Posted by Grandma on June 21, 2016
When my youngest son was a baby he loved to climb. He climbed out of his crib, opened his dresser drawers to use as a ladder and climbed to the top. He climbed anything and everything. The older he got the more he climbed. One day I went outside to find that he had scaled the house and was sitting comfortably on the peak of the roof. He loved to impress his brothers and friends by hanging from a tree branch by one arm, drawing up his legs, scratching his armpit with his other arm and grunting like a monkey.
One day while shopping for Christmas presents my husband and I came across an unusual piece. A twelve inch by twelve inch clay etching of a monkey. It was one solid piece that consisted of a frame, flat background and monkey. It was painted in lovely jungle shades. It even had hooks on it to hang on a wall. We hung it over his bedroom door.

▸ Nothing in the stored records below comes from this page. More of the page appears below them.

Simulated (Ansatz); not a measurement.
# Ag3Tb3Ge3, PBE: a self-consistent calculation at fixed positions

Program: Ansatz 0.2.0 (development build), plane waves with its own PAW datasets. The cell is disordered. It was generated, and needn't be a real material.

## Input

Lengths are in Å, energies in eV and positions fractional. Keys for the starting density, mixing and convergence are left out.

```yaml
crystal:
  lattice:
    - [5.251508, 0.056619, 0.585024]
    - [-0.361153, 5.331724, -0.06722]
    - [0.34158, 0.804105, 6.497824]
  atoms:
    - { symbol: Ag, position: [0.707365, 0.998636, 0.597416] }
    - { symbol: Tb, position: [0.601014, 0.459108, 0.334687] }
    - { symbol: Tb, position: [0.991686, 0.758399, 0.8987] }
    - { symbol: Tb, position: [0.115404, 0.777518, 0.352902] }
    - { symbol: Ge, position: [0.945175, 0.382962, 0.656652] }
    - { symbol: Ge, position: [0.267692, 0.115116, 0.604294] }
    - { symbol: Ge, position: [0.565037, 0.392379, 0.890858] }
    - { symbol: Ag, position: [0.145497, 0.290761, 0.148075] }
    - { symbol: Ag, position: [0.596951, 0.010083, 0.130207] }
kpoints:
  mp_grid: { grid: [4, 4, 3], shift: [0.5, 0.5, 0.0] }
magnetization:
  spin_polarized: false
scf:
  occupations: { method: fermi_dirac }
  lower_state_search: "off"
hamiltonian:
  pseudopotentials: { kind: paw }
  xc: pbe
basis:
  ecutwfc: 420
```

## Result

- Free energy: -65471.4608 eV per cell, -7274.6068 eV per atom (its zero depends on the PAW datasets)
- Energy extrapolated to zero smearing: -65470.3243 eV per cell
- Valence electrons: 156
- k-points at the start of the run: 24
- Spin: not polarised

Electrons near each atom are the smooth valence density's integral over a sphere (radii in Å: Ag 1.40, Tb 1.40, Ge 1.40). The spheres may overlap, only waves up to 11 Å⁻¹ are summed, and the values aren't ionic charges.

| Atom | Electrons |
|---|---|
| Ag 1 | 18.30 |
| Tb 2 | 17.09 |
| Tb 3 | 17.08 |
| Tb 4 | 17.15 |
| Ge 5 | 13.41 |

Decades later while downsizing we decided to give the monkey to my son. Well he loved it, or perhaps the memories of it so much that he hung it in his kitchen. His wife didn’t mind as she was one of the ones he impressed with his branch hanging routine. My two grandchildren didn’t say anything as they were too young to care about decor. Until one day…
The conversation went something like this:
Dad: Eat your dinner.
Son: I don’t like it.
Dad: How do you know you haven’t even tried it?
Son: I can tell just by looking at it.
Dad: Well you better eat it or you’ll end up like your brother.
Son: What brother?
Dad: That brother ( my son points to the monkey on the wall.) Rodriguez wouldn’t eat his supper either.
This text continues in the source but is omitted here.